Saturday, November 18th, 2017

AGF money manager report March 2012

Rory Flynn, AGF International Advisors Chief Investment Officer since Sept. 2011 and with AGFIA since 1992, spoke to financial advisors by webcast.

Funds managed by AGFIA have experienced below average performance over the last four years due to their relatively high investment in European companies and European financial companies in particular.  The companies owned by the funds continue to do brisk business and in many cases are taking advantage of their weaker competitors to emerge stronger for the next economic cycle.

Since the fall of 2011 Rory has adjusted the risk controls on the funds by setting limits on exposure to any particular sector, requiring some content from different sectors and reducing the maximum investment in any one company.  AGF Global Value will now hold no more than 5% in one company and will hold between 50 and 70 companies at any one time.  While this is a modest overall change, the managers believe it will reduce the fund’s price fluctuations over time with the same expected returns.
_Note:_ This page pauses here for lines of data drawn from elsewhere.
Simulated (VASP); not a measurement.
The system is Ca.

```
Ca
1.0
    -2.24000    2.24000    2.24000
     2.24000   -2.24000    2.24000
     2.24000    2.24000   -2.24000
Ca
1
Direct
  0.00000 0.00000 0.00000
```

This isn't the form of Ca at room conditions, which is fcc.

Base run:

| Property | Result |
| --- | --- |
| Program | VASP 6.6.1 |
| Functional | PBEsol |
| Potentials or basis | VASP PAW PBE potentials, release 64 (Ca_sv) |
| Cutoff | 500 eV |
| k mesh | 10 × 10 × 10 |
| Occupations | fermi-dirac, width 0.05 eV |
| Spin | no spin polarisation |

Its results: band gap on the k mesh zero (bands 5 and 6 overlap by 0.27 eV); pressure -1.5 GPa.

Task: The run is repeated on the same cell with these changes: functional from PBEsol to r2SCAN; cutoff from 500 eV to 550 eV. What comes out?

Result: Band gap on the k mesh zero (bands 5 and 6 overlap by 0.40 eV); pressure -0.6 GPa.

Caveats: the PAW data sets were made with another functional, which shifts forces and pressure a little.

The dividend yield of the companies in AGF Global Value is currently 4.8% and the earnings yield is about 9%.  Companies pay dividends to investors from their total earnings, and may use the rest of their earnings to build cash, pay down debt, grow their business, buy back their shares or make acquisitions – all of which are good for investors.  This is in an environment where long term government bonds pay about 2%.  This is quite remarkable since on average, dividends double in 10 years and so do share prices, while a bond has a fixed value and a fixed income.  This indicates a deep level of fear in the minds of investors, since by choosing bonds they are accepting an income 60% lower than dividend yields and  78% lower than earnings yields in order to have higher investment price stability.

In summary, equity prices are low in both historical and relative (compared to bonds) terms and this bodes very well for future returns.  Markets have been consolidating for some time now and it appears that phase may be over, with significant gains in just the last few months perhaps indicating the next part of a return up to historically normal price levels.